In an email to 1819 News, a university spokeswoman said that the group message in question was not the official group message of the BSU. Though the group message is titled "AU Connect: Brought to you by The Throwdown" and contains an Auburn logo, as seen on the screenshots obtained by 1819 News, the spokeswoman also said that the group "includes hundreds of people from multiple universities."

The spokeswoman stated that the university's Office of Affirmative Action and Equal Employment is investigating the matter.

Heard initially reported the leaked information to Turning Point USA (TPUSA), a conservative campus organization that published a short article about the findings. 

In the editorial, The Plainsman's editorial board insisted that racial slurs against white people did not carry the same weight as racial slurs against black people and encouraged readers to ignore the outrage over the incident and, instead, focus on honoring Black History Month.
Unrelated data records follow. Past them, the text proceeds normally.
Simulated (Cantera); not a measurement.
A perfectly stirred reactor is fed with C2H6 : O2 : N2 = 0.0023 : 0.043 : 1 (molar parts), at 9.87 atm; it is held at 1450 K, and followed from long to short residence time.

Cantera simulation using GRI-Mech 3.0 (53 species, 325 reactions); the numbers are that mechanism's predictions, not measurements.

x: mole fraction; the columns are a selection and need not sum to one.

"It seems that, for the most part, everyone is in agreement that a Google document of 'anti-white racial slurs' is in no way, shape or form the same as the historic systematic and structural racism that has produced the type of racial slurs Black people have had to endure for centuries," the editorial read. "...Instead of spoon-feeding our readers all of the ways that this incident is not at all comparable to if the opposite were true, The Plainsman encourages our readers to remember the importance of Black History Month and engage in events that recognize it."